I see the various discussions with people taking my name in vain. I should like to remark when I get home: some good bit of time away in blog-life.

AxeBites

Various guitars I see floating by, mostly Gibson and mostly eBay.


Early Norlin ES-335 -- 1970, in Walnut ("ES-335TDW"). This is a period-piece look and feel, and arguably the sound as well but that's to cut things very finely. A "classic" 335 would be the original of 1958 in the Sunburst or Natural finish, or the Cherry Red of 1959; the Walnut of 1970 (second year of that finish offering) is not really a "classic" 335. In the history of the Gibson aesthetic, this is analogous to, say, vertically-striped polyester bell-bottoms or Bahama Blue shag carpeting. None of this is to say that they're not cool guitars, and this is a nice one. Excellent photographs.

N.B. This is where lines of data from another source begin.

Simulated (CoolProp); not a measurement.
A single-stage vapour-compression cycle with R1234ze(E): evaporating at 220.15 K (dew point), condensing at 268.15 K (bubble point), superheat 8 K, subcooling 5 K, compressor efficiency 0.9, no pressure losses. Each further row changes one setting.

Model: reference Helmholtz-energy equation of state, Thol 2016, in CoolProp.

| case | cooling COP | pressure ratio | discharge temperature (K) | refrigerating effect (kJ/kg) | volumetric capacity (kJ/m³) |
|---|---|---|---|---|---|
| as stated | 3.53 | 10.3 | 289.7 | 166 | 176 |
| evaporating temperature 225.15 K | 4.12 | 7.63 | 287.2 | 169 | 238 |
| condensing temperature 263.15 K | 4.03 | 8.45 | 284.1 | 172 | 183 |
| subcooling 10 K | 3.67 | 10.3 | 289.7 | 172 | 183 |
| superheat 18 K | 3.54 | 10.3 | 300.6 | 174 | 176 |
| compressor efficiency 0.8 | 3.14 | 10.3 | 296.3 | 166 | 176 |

Chrome hardware, featuring the trapeze tailpiece (like my L-47 and I've always liked it) and ABR-1 bridge with period-typical nylon saddles. Bound rosewood fretboard, with small block markers, and then the crown inlay at the machine head. These would be the T-top Humbuckers. Vintage Nazis would moan that the upper bouts are pointy (the body templates were wearing-out in the factory) and the fourteen-degree machine head with the volute signals a sometimes not-fun era of the line, but these things really do rock or moan or whatever you want a 335-type semi-hollow to do. ...which, of course, is because it really is a 335.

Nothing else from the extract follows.